Landscapes are gateways into other worlds.
Shifting Landscapes explores new collaborative forms of coexistence, born from the shifting contexts they sit within, inviting provocative and environmentally conscious architecture.
Coexistence is not a fixed condition, but rather a continuous negotiation between people, structures, geographies, systems, ecologies and time. It implies proximity and tension, shared ground and differing needs.
This year, Ireland will be our testing ground – specifically, a 170km corridor between Dublin and Belfast: a line cutting through visible and invisible thresholds and conditions, overlapping contrasting sovereignties, infrastructures and land uses. This terrain is shaped by ever-changing weather, embedded with deep social and political forces and mythical cultural narratives, and layered with memories of labour, ownership and identity. It also holds quiet, often overlooked forms of coexistence: shared landscapes, parallel economies, collective rituals and interdependent systems. We will question how architecture might respond to these environments with care and curiosity.

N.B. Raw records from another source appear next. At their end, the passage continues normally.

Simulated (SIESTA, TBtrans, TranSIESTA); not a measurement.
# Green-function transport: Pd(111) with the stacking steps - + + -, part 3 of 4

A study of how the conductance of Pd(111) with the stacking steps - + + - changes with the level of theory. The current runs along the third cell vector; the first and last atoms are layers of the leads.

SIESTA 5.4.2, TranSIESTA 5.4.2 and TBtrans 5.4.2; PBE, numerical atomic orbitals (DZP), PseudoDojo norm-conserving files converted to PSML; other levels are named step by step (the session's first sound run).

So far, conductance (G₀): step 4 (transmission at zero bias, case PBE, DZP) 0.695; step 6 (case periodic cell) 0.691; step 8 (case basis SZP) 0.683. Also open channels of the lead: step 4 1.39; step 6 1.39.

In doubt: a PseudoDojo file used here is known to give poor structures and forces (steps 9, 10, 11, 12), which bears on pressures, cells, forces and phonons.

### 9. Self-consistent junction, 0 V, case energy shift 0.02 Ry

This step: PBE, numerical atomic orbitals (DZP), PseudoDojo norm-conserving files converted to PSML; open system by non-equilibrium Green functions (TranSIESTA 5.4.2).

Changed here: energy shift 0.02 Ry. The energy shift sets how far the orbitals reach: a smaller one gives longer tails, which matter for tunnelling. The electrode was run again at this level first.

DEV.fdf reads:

Shifting in scale this year, the unit will develop generous and resilient civic architecture. We will design buildings as landscapes, learning from the environments we will experience first-hand. We will develop social and physical building ecosystems, as well as an understanding of natural construction materials and the potential of environmental conditions, emerging from close observation and a clear methodology. We encourage individual and diverse ideas and approaches, progressively tested over the year through large-scale models and experimental drawings.
Here, architecture becomes a way to read and rework relationships. Coexistence invites projects that unsettle, reimagine and reconstruct how we live, together, across difference and through the evolving landscapes we inhabit.